Search code examples
assemblymasmmasm32

What's the point of the pointer in MASM?


I am learning Assembly Language For Intel-Based Computers, and there is something that quite confuses me.

It is known that, we can use any General-Purpose Registers to address, like this:

.data
array1 byte 1,2,3,4
.code
mov esi,offset array1
mov al,[esi] ; al=1
mov al,[esi+1] ; al=2
mov al,[esi+2] ; al=3
mov al,[esi+3] ; al=4

The [esi+idata](idata is the immediate data) is just like the pointer, strong and enough.

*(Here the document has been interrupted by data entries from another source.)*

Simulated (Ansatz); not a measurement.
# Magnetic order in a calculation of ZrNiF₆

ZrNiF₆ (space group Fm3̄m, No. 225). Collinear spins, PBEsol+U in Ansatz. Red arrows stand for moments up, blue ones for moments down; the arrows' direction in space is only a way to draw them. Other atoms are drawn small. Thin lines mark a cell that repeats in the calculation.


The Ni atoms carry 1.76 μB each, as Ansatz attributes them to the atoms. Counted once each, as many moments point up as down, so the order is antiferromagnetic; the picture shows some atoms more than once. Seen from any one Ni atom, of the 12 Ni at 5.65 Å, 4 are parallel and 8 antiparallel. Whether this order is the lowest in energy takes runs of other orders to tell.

But the book tells me how to type define a pointer like this:

pbyte tpyedef ptr byte
.data
array1 byte 1,2,3,4
ptr1 pbyte array
.code
mov esi,ptr1
mov al,[esi] ; al=1
mov al,[esi+1] ; al=2
mov al,[esi+2] ; al=3
mov al,[esi+3] ; al=4

So what realy confuses me is that since the array1 is a pointer to the data, what's the point of ptr1? The pointer also requires 4 bytes to store.

Isn't mov esi,ptr1 equal to mov esi,offset array1?

Also, the book gives different types of the pointer like:

pbyte tpyedef ptr byte
pbyte tpyedef ptr word
pbyte tpyedef ptr dword
pbyte tpyedef ptr qword

Doesn't the pointer just point one byte in the memory? What's the difference? I have tried like this:

pt typedef ptr qword 
.data 
array byte 1,2,3,4,5,6,7,8
arrptr pt array
.code
mov esi,arrptr
mov eax,[esi]

And I get 04030201 in eax, a dword type, not a qword.

In summary, I wonder whether it is quite necessary for the pointer existence in MASM. Or is there something that the pointer can but [esi+idata] can't?


Solution

  • Isn't mov esi,ptr1 equal to mov esi,offset array1?

    Beware that mov esi, ptr1 actually means mov esi, DWORD PTR [ptr1] and that's an important distinction.
    It's an indirect level more than mov esi, OFFSET array.

    Simply put - if array resides at, say, 0x1000 than mov esi, OFFSET array is just the readable version of mov esi, 1000h (the actual instruction executed).
    While, if ptr1 is at 0x1010, mov esi, ptr1 is assembled into mov esi, DWORD PTR [1010h] - Read the content of the DWORD at 0x1010 and store it into ESI.

    In order for the two instructions to have the same behaviour, the DWORD at 0x1010 must be 0x1000 (i.e. points to array).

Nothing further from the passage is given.